This work, purportedly about the election of 1800, actually spends less than 1/4 of its length on the election & the various machinations associated with same. That is a good thing. Rather, it reviews, superficially yet very powerfully, the forces that in the years after 1776 brought forth the Federalists, anti-Federalists & Jeffersonian Republicans, as well as the sideward glance at the first glimmerings of a "political machine" in the hands of Aaron Burr. It is this interpretation of the 2 decades running up to the election that makes the election crystal-clear. This book also has outstanding narration. Someone who speaks with emphasis & doesn't have to be suffered through. The only weakness of the book, frankly, is the short section that follows the events of the elections, which treads on very well worn ground (Burr's post 1800 shenanigans, Hamilton, Jefferson/Adams correspondence) & does not add anything substantial to the record here. A very small complaint. It still deserves 5 stars in by book.
You would be justified if you thought there are too many books about the Civil War & about Lincoln. I believe there are more books about Lincoln than there are about any figure in the western canon. So I looked askance at yet another one. Since I had read 2 other excellent volumes by Foner, including one I highly recommend about reconstruction, I took the dive.
Foner has produced something unique here. He has followed the line of the history of antebellum racism and thought about slavery, in general, and Lincoln's thoughts and actions about it in particular. There may not be anything 100% new in the book, but the way it is all put in one place, chronologically and with ample evidence, is what makes it a valuable addition to history.
Lincoln was both a man of his time and a professional politician. That has to be the starting point for any discussion of his views and actions about slavery in the United States. As Foner makes clear, Lincoln always had an abhorrence of slavery and unpaid servitude in general. Which does not mean he was not a racist by our 21st century standards. Lincoln was not the most anti-slavery man, or politician of his time ... had he been so, we would not know his name today, because he never could have become so prominent in politics nor become president.
Foner's accomplishment is to show how Lincoln's views changed over his career. From someone not terribly concern about slavery (in the 1840s, for instance) but still against it, to someone increasing concerned about it (in the 1850s) but mainly in the context of territorial expansion, to someone who gradually recognized it as the central cause of the war between the states. Along the way, Lincoln did drag along some of his cherished (and now repudiated) ideas, like the idea of colonization (which he held until late in his presidency in some fashion). And a habit of demeaning blacks in his manner of talking (like using the n-word and telling jokes). Highly recommended.

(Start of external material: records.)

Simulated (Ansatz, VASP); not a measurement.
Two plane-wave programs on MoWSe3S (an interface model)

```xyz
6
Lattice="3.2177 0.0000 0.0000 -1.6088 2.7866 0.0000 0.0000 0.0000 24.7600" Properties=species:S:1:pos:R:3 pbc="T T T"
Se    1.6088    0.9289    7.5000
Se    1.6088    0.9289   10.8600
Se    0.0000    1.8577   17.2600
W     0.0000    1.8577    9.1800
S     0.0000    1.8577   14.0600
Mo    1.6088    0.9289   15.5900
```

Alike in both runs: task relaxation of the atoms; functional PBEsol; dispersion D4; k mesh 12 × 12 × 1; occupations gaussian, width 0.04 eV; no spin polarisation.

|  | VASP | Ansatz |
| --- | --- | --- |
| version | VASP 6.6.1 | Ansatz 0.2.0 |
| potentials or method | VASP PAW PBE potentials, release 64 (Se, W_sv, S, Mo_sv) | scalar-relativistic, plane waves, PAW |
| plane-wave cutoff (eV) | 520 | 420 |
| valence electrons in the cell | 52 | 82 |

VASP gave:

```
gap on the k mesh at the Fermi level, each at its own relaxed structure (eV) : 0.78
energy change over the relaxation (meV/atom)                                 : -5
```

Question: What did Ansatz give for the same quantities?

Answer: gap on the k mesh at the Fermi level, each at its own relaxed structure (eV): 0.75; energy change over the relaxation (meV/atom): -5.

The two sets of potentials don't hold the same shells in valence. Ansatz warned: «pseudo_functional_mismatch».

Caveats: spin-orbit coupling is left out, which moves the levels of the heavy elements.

This book, which richly deserves National Critics Circle Award for Nonfiction, is a beautifully written history. The author, Isabel Wilkerson, does not take the statistically-intense route in explaining one of the most important (yet often forgotten) history events in 20th century US history. Rather, she follows three families in their migration from Florida, Mississippi and Louisiana/Georgia, to northern homes in NY, Chicago and Los Angeles. Along the way, the reader gets a full biography of 6 "ordinary" people, their extended families, their life in the south, the transition to the north, living in the north, and the ends of their lives. Wilkerson does a good job interspersing in this fascinating set of tales the statistical and other evidence about the migration in general. While showing the common and distinct elements experience by these individuals and families. The books nicely toggles back & forth between the 3 families, without getting irritating or confusing. The narration is also excellent.